Hence, in this contribution, we begin by reproducing and validating two previous findings, over DUC 2004 Task 2. First, that the ROUGE-2 [9] metric is aligned with user judgements for summary quality, but generalising this finding in the context of crowd-sourcing. Second, that there exists measurable variability in the sentence selection behaviour of state-of-the-art summarisation algorithms exhibiting similar ROUGE-2 scores, but confirming such variability via a complementary form of analysis, adding to the weight of evidence of the original finding. Further, in this paper, we reproduce the Random and Lead baselines, over the DUC 2004 and TAC 2008 newswire summarisation datasets. Observations from such experiments include: a validation of the lower-bound on acceptable summarisation effectiveness; findings that the effectiveness of the simple Lead baseline used at DUC and TAC can be improved; and that the Lead baseline augmented with anti-redundancy components is competitive with several standard baselines, over DUC 2004. Finally, we reproduce a series of standard and state-of-the-art summarisation algorithms. Observations from these experiments include: optimisations to several standard baselines that improve effectiveness; results indicating that state-of-the-art techniques, using integer linear programming and machine learning, are not always more effective than simple unsupervised techniques; and additionally, that an oracle system optimising the selection of different anti-redundancy components, on a per-topic basis, can potentially lead to improvements in summarisation effectiveness.

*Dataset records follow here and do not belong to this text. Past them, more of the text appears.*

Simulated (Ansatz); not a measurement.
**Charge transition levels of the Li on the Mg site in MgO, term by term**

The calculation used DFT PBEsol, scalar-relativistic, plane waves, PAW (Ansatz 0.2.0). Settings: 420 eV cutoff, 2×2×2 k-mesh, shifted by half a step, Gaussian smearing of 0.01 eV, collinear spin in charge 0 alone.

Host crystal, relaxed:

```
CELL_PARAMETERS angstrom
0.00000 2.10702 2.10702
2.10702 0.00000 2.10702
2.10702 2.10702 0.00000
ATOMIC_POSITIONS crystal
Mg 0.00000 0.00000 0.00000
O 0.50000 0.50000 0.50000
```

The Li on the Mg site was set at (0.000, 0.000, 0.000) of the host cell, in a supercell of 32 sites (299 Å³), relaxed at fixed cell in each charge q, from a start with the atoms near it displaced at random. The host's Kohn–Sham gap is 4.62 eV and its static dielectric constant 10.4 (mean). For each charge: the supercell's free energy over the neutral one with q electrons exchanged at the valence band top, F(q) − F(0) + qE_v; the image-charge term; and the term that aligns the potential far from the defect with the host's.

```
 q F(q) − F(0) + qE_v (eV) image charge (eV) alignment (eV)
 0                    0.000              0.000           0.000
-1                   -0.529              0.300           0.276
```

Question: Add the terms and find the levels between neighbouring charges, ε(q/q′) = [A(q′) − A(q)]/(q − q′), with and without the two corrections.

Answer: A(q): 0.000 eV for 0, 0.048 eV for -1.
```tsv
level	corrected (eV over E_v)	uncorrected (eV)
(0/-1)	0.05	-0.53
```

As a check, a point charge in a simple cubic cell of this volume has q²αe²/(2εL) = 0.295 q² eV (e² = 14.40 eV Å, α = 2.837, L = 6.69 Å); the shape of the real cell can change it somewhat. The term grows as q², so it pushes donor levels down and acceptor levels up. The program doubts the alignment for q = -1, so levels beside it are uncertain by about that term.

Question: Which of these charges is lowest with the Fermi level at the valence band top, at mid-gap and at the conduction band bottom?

The remainder of this paper is organised as follows: We report our experimental setup in Sect. 2, describing summarisation algorithms, datasets, and the evaluation process. In Sect. 3, we present the results from a user study reproducing and validating previous findings that the ROUGE-2 metric aligns with user judgements for summary quality. In Sect. 4, we reproduce and validate previous findings that, despite exhibiting similar ROUGE-2 scores, state-of-the-art summarisation algorithms vary in their sentence selection behaviour. In Sect. 5, we reproduce the Random and Lead baselines, making several observations over the DUC 2004 and TAC 2008 datasets. In Sect. 6, we reproduce standard baselines and state-of-the-art systems, making further observations over the DUC 2004 and TAC 2008 datasets. Finally, Sect. 7 summarises our conclusions.

2 Reproducible Experimental Setup

In this section, we briefly describe the summarisation algorithms that we investigate, with full details available in the relevant literature [7]. Then, we also describe the anti-redundancy components that aim to minimise repetition in the summary text. Following this, we provide details of the evaluation datasets and metrics used in our experiments.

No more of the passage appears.